But something in the message touched enough listeners for the song to climb the charts. I was one of those listeners. Perhaps the song was even one small step on my path to writing this urbanism blog.
“American City Suite” is about the decline of cities in the 1970s, with the songwriters tracking the transition from the fond memories of youthful play toward the adult realities of drug-dealing and urban decay. It culminates in a deathbed watch for city life. It seems likely that the lyrics were specifically directed at New York City.
One can interpret the lyrics as the changes in how one views a city during the transition from youth into adulthood. But story arc also tracks the changes that were occurring in the cities of the early 1970s. The setting of the song coincides with the final stages of Robert Moses’ role in New York, much of which was an effort to convert streets from places where stickball was played into conduits for funneling commuters toward the suburbs.

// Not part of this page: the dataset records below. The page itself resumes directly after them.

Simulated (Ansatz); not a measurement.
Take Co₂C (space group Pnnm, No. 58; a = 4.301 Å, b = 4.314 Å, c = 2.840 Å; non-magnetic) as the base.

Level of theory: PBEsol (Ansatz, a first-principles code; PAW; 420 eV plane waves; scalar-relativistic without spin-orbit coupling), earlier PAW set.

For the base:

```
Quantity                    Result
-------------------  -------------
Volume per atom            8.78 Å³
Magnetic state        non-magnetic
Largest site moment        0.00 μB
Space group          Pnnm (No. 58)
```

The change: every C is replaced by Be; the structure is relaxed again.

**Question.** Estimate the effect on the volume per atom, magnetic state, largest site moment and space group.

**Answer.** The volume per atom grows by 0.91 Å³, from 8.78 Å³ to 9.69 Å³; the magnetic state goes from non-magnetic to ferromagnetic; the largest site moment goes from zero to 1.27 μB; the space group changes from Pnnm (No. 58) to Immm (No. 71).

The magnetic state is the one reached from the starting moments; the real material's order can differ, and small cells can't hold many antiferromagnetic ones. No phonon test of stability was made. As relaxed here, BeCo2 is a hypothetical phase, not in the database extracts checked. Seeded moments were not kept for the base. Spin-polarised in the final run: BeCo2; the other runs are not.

But rather than reading my interpretation, take a listen. And try not to smile at the lines, “Something ‘bout their sweaters make you play a little better. Or at least you tried.”
Okay, it’s a bit saccharin, but there are legitimate and heartfelt emotions under the sometimes cheesy presentation. Forty years later, it still resonates with me.
The Kinks come close to evoking urbanism as memorably as Cashman & West. But the Kinks’ theme was often the rejection of the hustle and bustle of city life in favor of a pastoral village life. The Kinks would likely concur with the goal of new urbanism to create more opportunities for human connection within the city, but that concurrence wasn’t reflected in their songwriting.
Do any of you have favorite songs that evoke urbanism? Please share.
(Some may find the name Cashman familiar. After he and Tommy West ended their partnership, Terry Cashman went on to write and record the well-known baseball anthem, “Willie, Mickey, and the Duke”. So his career includes a tribute to much that was good about New York City in the 1950s and a lamentation for much that had gone wrong by the 1970s. It’s a remarkable set of songwriting bookends.)